Skip to main content

Object tracking

AXIS Scene Metadata uses standard Multi-Object Tracking (MOT) concepts to produce a consistent stream of detections, object states, and tracks.

In an object tracking system, sensors generate measurements or detections of objects in the environment. A tracker associates detections over time to maintain identities and estimate each object’s state.

Computer vision is a common source of measurements: an AI model or algorithm detects and classifies objects per frame. A tracker then maintains identity continuity and updates the state across frames.

An object's state represents the current attributes of a tracked object. The object state typically includes position, classification, and appearance. The exact attributes depend on the tracker configuration and capabilities. The tracker continuously updates the state based on new observations and model predictions.

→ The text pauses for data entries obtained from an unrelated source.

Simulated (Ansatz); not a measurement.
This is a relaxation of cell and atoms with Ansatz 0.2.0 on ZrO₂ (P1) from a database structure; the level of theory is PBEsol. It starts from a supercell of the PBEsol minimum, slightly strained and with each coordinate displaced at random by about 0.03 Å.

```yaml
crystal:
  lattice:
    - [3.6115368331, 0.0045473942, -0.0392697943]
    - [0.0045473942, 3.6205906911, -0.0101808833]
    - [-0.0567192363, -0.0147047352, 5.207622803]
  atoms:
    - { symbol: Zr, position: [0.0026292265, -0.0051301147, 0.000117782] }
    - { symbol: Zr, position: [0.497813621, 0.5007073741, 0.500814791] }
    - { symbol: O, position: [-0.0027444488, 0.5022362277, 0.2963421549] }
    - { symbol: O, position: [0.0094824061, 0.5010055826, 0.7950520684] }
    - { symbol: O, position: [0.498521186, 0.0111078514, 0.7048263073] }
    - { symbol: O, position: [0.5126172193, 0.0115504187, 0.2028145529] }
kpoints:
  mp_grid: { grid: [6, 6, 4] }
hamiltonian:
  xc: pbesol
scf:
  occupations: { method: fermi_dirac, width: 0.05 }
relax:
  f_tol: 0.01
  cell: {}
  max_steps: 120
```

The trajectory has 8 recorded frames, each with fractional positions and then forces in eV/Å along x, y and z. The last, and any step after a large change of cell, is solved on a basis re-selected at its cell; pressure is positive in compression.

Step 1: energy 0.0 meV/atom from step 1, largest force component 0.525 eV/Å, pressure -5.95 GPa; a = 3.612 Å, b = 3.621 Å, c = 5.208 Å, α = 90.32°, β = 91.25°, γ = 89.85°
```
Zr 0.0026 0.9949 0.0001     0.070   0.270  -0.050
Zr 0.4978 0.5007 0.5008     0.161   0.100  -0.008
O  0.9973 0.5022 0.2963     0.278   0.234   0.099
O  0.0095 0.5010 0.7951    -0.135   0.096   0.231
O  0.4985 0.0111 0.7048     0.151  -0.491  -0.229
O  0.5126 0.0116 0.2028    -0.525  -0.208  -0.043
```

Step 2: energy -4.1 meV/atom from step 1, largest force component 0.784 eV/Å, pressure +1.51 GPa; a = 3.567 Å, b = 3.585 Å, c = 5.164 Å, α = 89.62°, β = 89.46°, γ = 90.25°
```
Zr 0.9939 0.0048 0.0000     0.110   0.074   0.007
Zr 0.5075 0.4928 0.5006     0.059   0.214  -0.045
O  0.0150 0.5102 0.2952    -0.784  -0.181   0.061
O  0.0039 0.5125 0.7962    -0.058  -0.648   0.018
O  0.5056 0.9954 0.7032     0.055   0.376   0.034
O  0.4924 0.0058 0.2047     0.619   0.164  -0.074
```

A time-ordered sequence of states for a single object forms a track. A track is created on the first reliable detection, updated on each associated detection, and terminated when the tracker no longer has sufficient evidence to maintain it. The track sequence is represented and realized via the Object Track id in ADF and tt:Object in ONVIF.

Tracking is not limited to video, radar and other sensors can also be used. For radar, tracking involves maintaining multiple object hypotheses across consecutive scans.

Combining outputs from multiple sensors and tracking algorithms (sensor fusion) improves robustness and accuracy by leveraging complementary signals at detection or track level.